Peter Andrews, the chief executive of the London Thames Gateway Development Corporation (LTGDC) , says that he fully expects it to become "a Covent Garden in the East End". A retail, housing and leisure hub abutting the Olympic Park, this Ikea village will be one of the things making the new East End a place in which people will be proud to live, as well as a tourist destination to die for.

It's a vision that excites or grates, depending on your feelings about the Swedish retail temple. But it seems to be a direction that the housing market is going in. The Inter Ikea site follows on the heels of a recently approved Tesco development in Bromley-by-Bow with 450 flats, a primary school, shops and hotel, which has been called a "supermarket suburb": itself one of a handful of Tesco housing sites in Dartford, Kent; Streatham, south London; and Woolwich, south-east London.

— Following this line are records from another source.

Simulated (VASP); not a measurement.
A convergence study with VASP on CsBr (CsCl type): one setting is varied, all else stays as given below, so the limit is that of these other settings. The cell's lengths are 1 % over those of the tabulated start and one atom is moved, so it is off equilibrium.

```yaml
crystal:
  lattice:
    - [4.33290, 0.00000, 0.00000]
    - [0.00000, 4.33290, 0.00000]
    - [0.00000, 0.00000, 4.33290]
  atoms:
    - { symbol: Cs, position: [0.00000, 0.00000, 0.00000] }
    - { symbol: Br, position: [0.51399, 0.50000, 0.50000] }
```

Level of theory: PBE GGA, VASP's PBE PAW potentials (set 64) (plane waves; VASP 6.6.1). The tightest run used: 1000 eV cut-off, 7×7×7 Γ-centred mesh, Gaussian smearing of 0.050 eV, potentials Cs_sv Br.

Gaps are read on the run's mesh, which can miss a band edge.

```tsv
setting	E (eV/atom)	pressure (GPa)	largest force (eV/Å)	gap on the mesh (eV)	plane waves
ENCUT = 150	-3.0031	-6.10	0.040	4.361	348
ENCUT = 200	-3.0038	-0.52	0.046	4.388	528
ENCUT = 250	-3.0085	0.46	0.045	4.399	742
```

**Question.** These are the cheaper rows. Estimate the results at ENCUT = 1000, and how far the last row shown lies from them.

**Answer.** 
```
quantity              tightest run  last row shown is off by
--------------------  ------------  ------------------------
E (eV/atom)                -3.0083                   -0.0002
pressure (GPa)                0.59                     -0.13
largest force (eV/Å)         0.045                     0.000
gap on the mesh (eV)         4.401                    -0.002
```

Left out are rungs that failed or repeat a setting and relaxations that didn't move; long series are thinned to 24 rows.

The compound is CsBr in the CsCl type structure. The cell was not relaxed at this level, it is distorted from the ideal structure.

It also shows a global move towards new players coming from retail into the housing market. Muji has done a development in Japan. This has attracted criticism from pundits such as Sir John Sorrell, a past chairman of the Commission for Architecture and the Built Environment (Cabe), who said: "Retailers don't just want to build a new supermarket nowadays. They want to redevelop town centres, with housing and shopping streets." This, he proposed, was not a great idea and one can see why: Tesco and Ikea's retail architecture doesn't exactly give one hope.

But then again, Inter Ikea's involvement in the British housing market is a remarkable addition to a go-slow, new-build market full of mock traditional boxes – all pitched roofs, "leaded" windows and fake chimney stacks – and here, next to the Olympic Park (the news luckily coincides with the beginning of the two-year run-up the Games), it's bound to make a splash.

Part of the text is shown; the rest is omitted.